McNellis: The Death of Retail?
According to the San Francisco Chronicle, “The outlook for physical retailers is grim, the sector roiled by store closings, layoffs and bankruptcies.” John E. McNellis, a principal at McNellis Partners in Palo Alto has been in the retail development industry for thirty-five years has addressed the commonly asked question, “Is retail really dead?”
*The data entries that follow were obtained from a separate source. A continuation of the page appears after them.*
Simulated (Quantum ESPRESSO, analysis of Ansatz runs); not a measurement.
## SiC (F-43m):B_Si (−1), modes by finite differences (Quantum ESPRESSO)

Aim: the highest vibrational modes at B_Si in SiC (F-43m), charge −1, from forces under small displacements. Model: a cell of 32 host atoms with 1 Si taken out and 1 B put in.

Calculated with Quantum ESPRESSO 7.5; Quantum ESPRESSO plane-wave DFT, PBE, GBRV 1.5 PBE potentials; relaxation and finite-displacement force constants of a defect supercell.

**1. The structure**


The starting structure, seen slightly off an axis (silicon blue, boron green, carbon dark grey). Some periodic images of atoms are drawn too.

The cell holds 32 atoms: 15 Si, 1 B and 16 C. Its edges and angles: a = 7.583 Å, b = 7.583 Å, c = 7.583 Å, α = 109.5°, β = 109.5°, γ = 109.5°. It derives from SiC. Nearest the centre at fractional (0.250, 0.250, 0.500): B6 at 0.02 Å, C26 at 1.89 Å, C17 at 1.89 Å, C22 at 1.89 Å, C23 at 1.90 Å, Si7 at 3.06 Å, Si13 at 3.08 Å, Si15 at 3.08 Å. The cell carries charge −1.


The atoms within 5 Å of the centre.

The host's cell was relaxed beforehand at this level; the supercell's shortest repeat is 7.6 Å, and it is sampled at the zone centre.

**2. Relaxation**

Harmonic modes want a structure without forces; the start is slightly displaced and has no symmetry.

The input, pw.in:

McNellis confirms that retail in 2017 has yet to be pretty, but it is not dead. Retail has been heavily influenced by e-commerce, an over-supply of retail footage as well as a fatal complacency among aging retailers. More than 3,000 stores have closed their doors so far this year, with predictions ranging up to 8,000 closures for the entire year. Bankruptcies of once thriving retailers may have more to do with their poor merchandising, out-of-touch management and lack of execution. Andy Dunn, the founder and CEO of Bonobos, points out that aside from Amazon, no other retail company has a chance on-line: “E-commerce is great. Only three problems: no IPOs, no M&A, no EBITDA”. After-all, the very best locations will always attract the next great retailer. Consider small, local supermarket-anchored shopping centers in urbanized locations. Where the co-tenants are all local business and the near-by population is both reasonably dense and unreasonably affluent. These factors have not and will not kill retail. Retail is just temporarily on the operating table.